So at noon today I went to hear Robert Fisk give a talk on campus, only a five minute walk from my office. It was exciting to me since Robert Fisk’s is a voice I know well from his reporting and excellent writing as a foreign correspondent for the Independent (the British newspaper, not the Santa Barbara free one). His is a voice I’ve learned to trust, and who can be relied on for considerable depth and vision in his pieces. In fact, until I learned of Juan Cole’s excellent blog Informed Comment last week (I sat with him in a day long meeting I reported on here) -which I recommend- his was pretty close to the only voice that I trusted to tell me what is really going on in the Middle East.

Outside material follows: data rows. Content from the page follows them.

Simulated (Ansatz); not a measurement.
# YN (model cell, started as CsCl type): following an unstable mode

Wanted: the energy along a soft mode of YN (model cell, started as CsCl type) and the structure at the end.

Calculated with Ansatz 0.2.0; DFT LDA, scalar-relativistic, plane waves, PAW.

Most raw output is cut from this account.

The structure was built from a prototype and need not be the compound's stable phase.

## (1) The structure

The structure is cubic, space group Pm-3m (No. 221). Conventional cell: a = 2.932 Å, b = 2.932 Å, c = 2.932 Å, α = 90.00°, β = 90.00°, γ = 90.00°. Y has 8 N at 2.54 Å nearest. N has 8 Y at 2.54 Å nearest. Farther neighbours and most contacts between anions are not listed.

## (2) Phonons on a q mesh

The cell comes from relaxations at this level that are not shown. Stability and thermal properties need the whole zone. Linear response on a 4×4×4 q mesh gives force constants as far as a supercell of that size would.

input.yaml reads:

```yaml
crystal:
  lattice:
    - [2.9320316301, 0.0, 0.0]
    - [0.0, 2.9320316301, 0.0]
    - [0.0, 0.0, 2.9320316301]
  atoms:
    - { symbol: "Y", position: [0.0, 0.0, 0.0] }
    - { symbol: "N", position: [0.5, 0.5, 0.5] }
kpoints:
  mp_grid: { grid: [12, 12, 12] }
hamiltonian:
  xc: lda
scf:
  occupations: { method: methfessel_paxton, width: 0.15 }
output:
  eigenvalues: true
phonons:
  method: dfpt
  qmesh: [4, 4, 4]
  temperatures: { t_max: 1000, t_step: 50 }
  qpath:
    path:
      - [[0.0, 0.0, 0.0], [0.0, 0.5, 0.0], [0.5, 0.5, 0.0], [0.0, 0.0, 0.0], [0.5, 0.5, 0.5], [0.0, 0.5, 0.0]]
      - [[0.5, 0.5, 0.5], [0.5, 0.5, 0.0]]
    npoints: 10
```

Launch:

So to learn (from a graduate student here in Physics, Tameem Allbash [thanks!]) that he was on campus was a pleasant surprise, and I thought it was rather odd that I did not notice the announcement. Surely this will be a huge event, and I should R.S.V.P. to someone, and arrive on time to make sure I get a seat. Right? Wrong. There was harldy any advertising (actually I saw none at all.) So in fact, there was a huge crowd (standing room only) in a huge open air square on the USC campus when Michael Moore came last year, and there were people standing at the back for lack of seats at the really large Presbyterian church, where George Galloway came to talk (I reported on it here). Now both of these guys came with a message that I actually (largely) agree with (and yes, people get angry and confused and not listen to Galloway because of who he is and who we’ve been told he is…..), but this guy, Robert Fisk, is really it! This guy has had 30 years experience in the region, and is everyday on the ground in Iraq, dodging bullets to report to us what is going on. He’s interviewed all sorts of people on all sides of the political divide(s) over many year. This is the guy for whom there should be fighting in the aisles to get tickets and seats to hear him talk.
So I showed up, and… there was about 50 people. Actually, I think I’m being generous in this estimate. Amazing. Just amazing, and sadly ironic. (You can’t excuse it all by saying that the people in the USA don’t know him as he is from the UK, because that’s the point. Given that there are so few clear voices on the issues he talks about, more people should know about him….)
Well, moving on from that shock, let me tell you a little about what he had to say. Let me say at the outset that he’s written a new book, and he was (in that apologetic manner that we British are so good at when it comes to money changing hands) promoting it. From what he said in the talk, I’m happy to tell you to go out and get it if you are interested. (Perhaps I should have bought a few copies and got them signed and sold them on to you, but I did not.)
This won’t be a complete report, but just some bits here and there to give you an idea of what he was saying, and how he said it. If you ever hear that he is talking somewhere near you, please consider going to hear what is really going on in the Middle East because frankly, it is at least as bad as you’ve feared.
One of his themes was, as he put it
refusing to follow the narrative laid down by our betters
and by “betters” he is referring, with tongue in cheek, to our political leaders, the Bush- and Blair- types; the Rumsfelds, Powells, Rices….. you get the idea. He spoke of the book as being a tribute to his father, with whom he did not see eye-to-eye (his father was mostly sympathetic to politics that the speaker did not agree with), but who nevertheless he had a lot of respect for, chiefly as a result of actions (or rather refusing to do certain actions) during the Second World War. In fact, the title of the book (“The Great War for Civilization: The Conquest of the Middle East”) came partly from the inscription on the back of one of the medals his father wore proudly every November 11th (Remembrance day in the UK – the analogue of Veteran’s day in the USA). Fisk of course questions the very notions in the title.
He says that the book is depressing, and was hard to write. He has poured in a lot of himself into this book, as you can tell from the strains in his voice as he talks about parts of it. Another excellent quote I managed to write down from him was about reporters in the region:
We should all carry history books in our back pockets; the reporters notebook should be a secondary concern.
And of course he is right, and painfully so. One cannot understand what is going on there without looking at the history of the region, particularly the “fine” work done there by the Western powers in the last century or so. To know the history is to see and recognize the same mistakes that were made in the past being made there again with eerie accuracy. He gave many examples. Some large scale some small. The large scale involves recalling the invasions by the British in that area of the world on a number of occasions, and the politics that was going on at the time, and the similarity of the situations and arguments. The small scale involves noting that the first British soldier to be killed by “insurgents” during the occupation was in 1920, near or in Fallujah. Many years later, he as a reporter, drove near the spot where the first American soldier to be killed by a roadside bomb during the occupation had fallen, in 2003. He saw his blood still on the ground. It was in Fallujah, not very far from the 1920 spot.